NEWS MEDIA UPDATE   ·   SECOND CIRCUIT   ·   Prior Restraints   ·   June 5, 2006


Panel orders judge to rule on security-letter speech gag

  • The First Amendment implications of the FBI’s speech gag regarding national security letters remain unclear and will be evaluated by a lower court in light of revisions to the PATRIOT Act.

June 5, 2006  ·   A federal court in New York has been ordered to decide whether the permanent gag imposed on recipients of FBI national security letters seeking access to information and records violates the First Amendment.

The U.S. Court of Appeals in New York (2nd Cir.) returned the case to federal district court this week after the U.S. Supreme Court last fall refused to take the case of several “John Does” who were recipients of the letters, and after Congress changed the law governing such letters. National security letters are administrative subpoenas that allow the FBI, in fighting terrorism, to gain access to electronic records, including those held by libraries and Internet service providers.

A three-judge appellate panel declined to resolve the First Amendment issues in light of changes Congress made to laws pertaining to the FBI’s use of the letters. Between the time the lawsuits were filed and the appellate court ruled, Congress last year changed the USA PATRIOT Act from requiring a total gag on recipients of national security letters to allowing recipients to consult a lawyer for legal advice or help with reference to the request.

A concurrence written by Judge Richard Cardamone noted that the novel First Amendment issues were not “unworthy of comment.” He questioned “the government’s urging that an endless investigation leads logically to an endless ban on speech flies in the face of human knowledge and common sense: witnesses disappear, plans change or are completed, cases are closed, investigations terminate.”

“Further, a ban on speech and a shroud of secrecy in perpetuity are antithetical to democratic concepts and do not fit comfortably with the fundamental rights guaranteed American citizens,” Cardamone wrote. “Unending secrecy of actions taken by government officials may also serve as a cover for possible official misconduct and/or incompetence.”

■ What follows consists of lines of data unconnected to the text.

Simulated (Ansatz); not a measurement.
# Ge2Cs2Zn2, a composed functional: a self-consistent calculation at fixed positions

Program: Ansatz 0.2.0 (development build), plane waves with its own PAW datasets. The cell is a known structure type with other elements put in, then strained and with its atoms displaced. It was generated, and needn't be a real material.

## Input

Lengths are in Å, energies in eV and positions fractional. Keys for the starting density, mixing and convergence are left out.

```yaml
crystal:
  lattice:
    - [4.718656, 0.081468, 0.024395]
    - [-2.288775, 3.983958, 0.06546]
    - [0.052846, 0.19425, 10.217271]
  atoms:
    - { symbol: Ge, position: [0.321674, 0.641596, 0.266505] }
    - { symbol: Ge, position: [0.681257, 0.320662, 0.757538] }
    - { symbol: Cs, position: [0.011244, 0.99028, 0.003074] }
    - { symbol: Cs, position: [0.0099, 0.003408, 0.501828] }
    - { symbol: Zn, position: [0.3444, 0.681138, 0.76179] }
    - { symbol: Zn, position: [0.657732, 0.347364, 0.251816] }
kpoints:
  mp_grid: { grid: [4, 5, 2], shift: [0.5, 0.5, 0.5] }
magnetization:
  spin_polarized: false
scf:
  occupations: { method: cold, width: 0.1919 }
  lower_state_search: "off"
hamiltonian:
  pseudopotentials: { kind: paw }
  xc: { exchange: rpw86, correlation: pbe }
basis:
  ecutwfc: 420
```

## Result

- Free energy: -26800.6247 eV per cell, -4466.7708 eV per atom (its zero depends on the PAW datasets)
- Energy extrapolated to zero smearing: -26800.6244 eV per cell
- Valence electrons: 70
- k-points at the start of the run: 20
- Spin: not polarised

Meredith Fuchs, general counsel of the National Security Archive at George Washington University, said it is unclear what the law change and the court’s decision will mean to the news media’s ability to report on such letters. Initial criticism of the letters was directed at the permanent ban on speech in the original law, specifically “the fact that there would be no way of knowing how these national security letters were used and whether they were being used abusively.”

The law change provides recipients of national security letters options for challenging the government’s demand for information, but it does not help the news media, Fuchs said.